Starts telling us how it went down. That basically that he and Tommy decided one night to go and find a black man to kill that black man so that they could get their spider web tattoos. As skinheads.

Speaker 3

It was definitely a different type of case. You know, a skinhead coming to fill a to kill somebody, a cowardly act.

Speaker 4

The family and I thought that this would be good if we found at least what happened to him. Can't do nothing about it, can't bring him back, but at least we would find out the truth.

Speaker 1

Aroan Wood was murdered in the spring of nineteen eighty nine. The case had been called for almost twenty years until two thousand and eight. That's when tom Guybison was put on trial. He stood accused of four charges, ethnic intimidation, carrying a firearm without a license, conspiracy to commit murder, and murder in the first degree. So far, I'd heard a great deal about the prosecution's case against him, and I wanted to hear the defense's case directly from the man who made it himself.

Speaker 5

He's scared to death, Jake. They're taking away his life.

Speaker 1

This is Mike Ferrell. He was Tom Guybison's lawyer, and he was quick to tell me just how precarious his client situation was at the time.

Speaker 5

He's facing life without parole and the only comfort he has, and he's got this crooked Irish kid who's trying to help him.

Speaker 1

Crooked Irish kid being you correct, Why do you call yourself a crooked Irish kid?

Speaker 5

Well, I have a crooked face, Jake.

Speaker 1

He means that quite literally, by the way, when he was just a baby, Mike had an operation and as a result, the left side of his face is paralyzed. It's not a parent immediately unless he smiles, and then you notice because it's really only a half smile. When I arrived at Mike's house in Philadelphia, he was prepared to retry this case. And I'm being serious here. He had his opening remarks printed and laid out on dining

room table. He'd retrieved all the files from this case, boxes of it, and after a brief introduction, you know, explaining his crooked face as he called it, he launched right into his opening arguments.

Speaker 5

I believe Tom Geybison is innocent.

Speaker 1

Tom Guybison is innocent, he told me, is as if the trial were going on right now in his dining room.

Speaker 5

They had no physical evidence, they had no gun, They had nothing but the ear witnesses of scorned girlfriends and Craig Peterson, who had been made an offer he couldn't refuse to escape prosecution in return for full immunity.

Speaker 1

Mike got worked up, read in the face, raised voice, leaning in close to me. At one point he actually apologized for getting so animated, said he couldn't help it. I learned that over the course of his career, Mike had carved out a niche for himself defending what Mike calls quote, unpopular persons, people who might alienate a jury. He represented a bunch of skinheads, but also guys like Mumiya abou Jamal, a black activist who is convicted of

murdering a white Philadelphia cop. Mike was on his legal team too.

Speaker 5

At cocktail parties, criminal defense attorneys are always asked, you know, how do you represent people who are accused of doing horrible things. My answer was, because I'm a sinner.

Speaker 1

When you say you're a sinner, though, what exactly do you mean by that? Do you mean that in a way that we're all sinners or you speaking specifically, or.

Speaker 5

Yes, we're all centers. I'm a sinner, and ultimately, no one is the worst thing that they've done in their life.

Speaker 1

One more thing that I should mention about Mike. Years after he defended Tom, he was convicted of money laundering and attempted witness tampering in another case involving marijuana dealers. It's safe to say Mike's entire career, start to finish defies convention. One of Mike's challenges in this case was to keep the jury from jumping to conclusions about his client, Tom Guybison. The whole skinhead thing was potentially a liability. It threatened to bias the jury against Tom from the start.

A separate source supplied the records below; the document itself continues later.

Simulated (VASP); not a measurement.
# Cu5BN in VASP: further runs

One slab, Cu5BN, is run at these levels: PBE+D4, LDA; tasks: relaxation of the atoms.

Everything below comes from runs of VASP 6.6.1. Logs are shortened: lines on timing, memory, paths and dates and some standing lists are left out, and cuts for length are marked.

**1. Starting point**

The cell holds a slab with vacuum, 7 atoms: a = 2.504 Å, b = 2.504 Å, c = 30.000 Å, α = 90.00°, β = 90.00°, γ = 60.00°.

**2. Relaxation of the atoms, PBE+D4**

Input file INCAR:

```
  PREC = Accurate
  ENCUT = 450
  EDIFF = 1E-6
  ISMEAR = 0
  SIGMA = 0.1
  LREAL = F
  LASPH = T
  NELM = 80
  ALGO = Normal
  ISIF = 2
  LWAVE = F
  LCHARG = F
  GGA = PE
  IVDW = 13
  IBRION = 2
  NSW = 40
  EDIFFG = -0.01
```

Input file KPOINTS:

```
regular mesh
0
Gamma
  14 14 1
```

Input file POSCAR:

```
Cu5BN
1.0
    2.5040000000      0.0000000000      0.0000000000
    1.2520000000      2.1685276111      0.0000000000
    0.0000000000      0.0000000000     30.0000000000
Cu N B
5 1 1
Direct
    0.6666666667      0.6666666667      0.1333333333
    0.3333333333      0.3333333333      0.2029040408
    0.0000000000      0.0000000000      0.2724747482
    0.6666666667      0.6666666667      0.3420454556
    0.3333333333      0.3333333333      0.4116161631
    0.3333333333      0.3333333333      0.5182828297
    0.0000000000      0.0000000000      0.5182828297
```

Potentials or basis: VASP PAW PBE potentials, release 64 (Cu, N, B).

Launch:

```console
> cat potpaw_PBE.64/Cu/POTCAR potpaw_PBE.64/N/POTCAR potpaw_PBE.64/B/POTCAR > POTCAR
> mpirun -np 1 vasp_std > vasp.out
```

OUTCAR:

To counter this, Mike described Tom in a very specific way. You might recall Tom once told a local newspaper that he was at one time a certain type of skinhead, a blue collar skinhead. Mike claimed that this was a very important distinction.

Speaker 5

Tom Geybison was a blue collar skinhead, and a blue collar skinhead did not advocate racism. He advocated, frankly, not on like our current magla, which is America First. Blue collar skinheads do not advocate racism.

Speaker 1

I had read that he had a Hitler tattoo though on his body.

Speaker 5

He did, and at some point in his younger life that was part of his ideology, but it was not his ideology when I represented him.

Speaker 1

I haven't been able to speak with Tom directly about this. He never responded to my requests for an interview. But based on the court records, Tom got the Hitler tattoo after the alleged murder. I know this because before the trial even started, his lawyer, Mike argued that the jury did not need to know about that tattoo, and the judge agreed. It was a win for the defense. Even so, it would be easy for a jury to make some snap judgments about who Tom Guybison was and what he believed.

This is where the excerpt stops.